Writing Apache Spark SQL custom logical optimization - API on waitingforcode.com

Versions: Apache Spark 2.4.0

In one of my previous posts I presented how to add a custom optimization to Apache Spark SQL. It was not a good moment to deep delve into the topic because of its complexity. That's why I will try to do a better job here by showing the API of native optimizations.

Data Engineering Design Patterns

Looking for a book that defines and solves most common data engineering problems? I wrote one on that topic! You can read it online on the O'Reilly platform, or get a print copy on Amazon.

I also help solve your data engineering problems 👉 contact@waitingforcode.com 📩

This post is an exercise for reverse engineering where I will try to analyze already existent optimization rules before building my own in one of the next posts. The post is composed of 5 sections. Each one explains one specific point of Apache Spark SQL logical optimization. The first of them defines a general template that you can meet in the source code. Two next sections focus on 2 methods of LogicalPlan that are used in the template: transform and resolve. The 4th section shows the role of the pattern matching guards. The last part terminates the post with a short recall of the elements that you can use in your custom optimization code.

The general template

The optimization rule must inherit the Rule[TreeType <: TreeNode[_]] class where the type is one of the nodes of the query AST (Abstract Syntax Tree). Among the examples of TreeNodes you will find Literal for the text values, GreaterThan for ">" expression, Filter for the predicates from WHERE clause and so forth. I written a post about the basics of Catalyst Optimizer in Spark SQL where you can find more details about the TreeNodes. All of them have one important thing in common, they are the children of the LogicalPlan abstract class.

After discovering the fact about the Rule base class, I started to analyze all the implementations available in the current version (2.4.0). From that analysis I figured out a global pattern used to write the logical plan optimization rules. The pattern can be summarized as:

// {{TRANSFORMATION}} = one of LogicalPlan's transform* methods
def apply(plan: LogicalPlan): LogicalPlan = plan.{{TRANSFORMATION}} {
  case agg: Aggregation => …
  case projection: Project => ...
}

As you can see, the rule starts with the call to one of LogicalPlan's transform-like methods. I will detail them in the next section. These methods take a partial function as a parameter. To recall, a partial function is a function that applies only on a subset of values. You can find more details in the dedicated post about Partial functions in Scala. The partial application explains why you retrieve the pattern matching inside the transform method. If the function is not supposed to handle some specific operator, its execution is simply skipped.

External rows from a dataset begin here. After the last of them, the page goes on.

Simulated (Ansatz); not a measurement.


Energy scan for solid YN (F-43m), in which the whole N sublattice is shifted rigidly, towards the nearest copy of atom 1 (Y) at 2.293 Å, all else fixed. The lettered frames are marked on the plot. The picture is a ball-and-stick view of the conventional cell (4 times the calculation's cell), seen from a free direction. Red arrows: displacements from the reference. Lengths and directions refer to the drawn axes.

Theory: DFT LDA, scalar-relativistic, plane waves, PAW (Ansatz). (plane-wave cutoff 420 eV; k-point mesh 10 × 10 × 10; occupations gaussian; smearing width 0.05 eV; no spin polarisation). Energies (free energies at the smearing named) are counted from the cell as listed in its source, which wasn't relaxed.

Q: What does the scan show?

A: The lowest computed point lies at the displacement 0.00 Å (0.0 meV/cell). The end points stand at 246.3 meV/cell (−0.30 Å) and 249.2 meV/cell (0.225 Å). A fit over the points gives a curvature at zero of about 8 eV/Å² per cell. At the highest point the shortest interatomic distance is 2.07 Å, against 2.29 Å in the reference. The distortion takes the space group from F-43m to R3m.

LogicalPlan and transform methods

Let's focus now on the transform* methods declared in LogicalPlan. In fact, these methods are defined partially in parent classes which are QueryPlan and UnaryNode.

The role of transform-like methods is to apply the optimization rule on the AST nodes. In the API you will find 2 kinds of methods, pre-order and post-order. The former ones are suffixed with Down keyword and apply the rule to the current node and all its children. The latter one is suffixed with Up and applies the rule first to all the children before the current node. Let's see some test cases to get a better idea about it:

private val selectStatement = {
  val letterReference = AttributeReference("letter", StringType, false)()
  val nameReference = AttributeReference("name", StringType, false)()
  val ageReference = AttributeReference("age", IntegerType, false)()
  val selectExpressions = Seq[NamedExpression](
    letterReference, nameReference
  )

  val dataset = LocalRelation(Seq(letterReference, nameReference, ageReference))
  Project(selectExpressions, dataset)
}


"transformDown" should "only apply to the current node and children" in {
  val transformedPlans = new scala.collection.mutable.ListBuffer[String]()
  selectStatement.transformDown {
    case lp => {
      transformedPlans.append(lp.nodeName)
      lp
    }
  }

  transformedPlans should have size 2
  transformedPlans should contain inOrder("Project", "LocalRelation")
}

"transformUp" should "apply to the children and current node" in {
  val transformedPlans = new scala.collection.mutable.ListBuffer[String]()
  selectStatement.transformUp {
    case lp => {
      transformedPlans.append(lp.nodeName)
      lp
    }
  }

  transformedPlans should have size 2
  transformedPlans should contain inOrder("LocalRelation", "Project")
}

LogicalPlan and resolve operators

But the transform-like methods are not the only ones used in the optimization rules. Another category, less frequently used though, groups resolveOperators* methods. The resolve-like functions are very similar to the transformations. The single difference is that they skip already analyzed nodes. The following test illustrates that difference:

private val selectStatement = {
  val letterReference = AttributeReference("letter", StringType, false)()
  val nameReference = AttributeReference("name", StringType, false)()
  val ageReference = AttributeReference("age", IntegerType, false)()
  val selectExpressions = Seq[NamedExpression](
    letterReference, nameReference
  )

  val dataset = LocalRelation(Seq(letterReference, nameReference, ageReference))
  Project(selectExpressions, dataset)
}

"resolveOperatorsUp" should "should only apply to the not analyzed nodes" in {
  val resolvedPlans = new scala.collection.mutable.ListBuffer[String]()
  val resolvedPlan = selectStatement.resolveOperatorsUp {
    case project @ Project(selectList, child) => {
      resolvedPlans.append(project.nodeName)
      project
    }
  }
  // Mark the [[Project]] as already analyzed
  SimpleAnalyzer.checkAnalysis(resolvedPlan)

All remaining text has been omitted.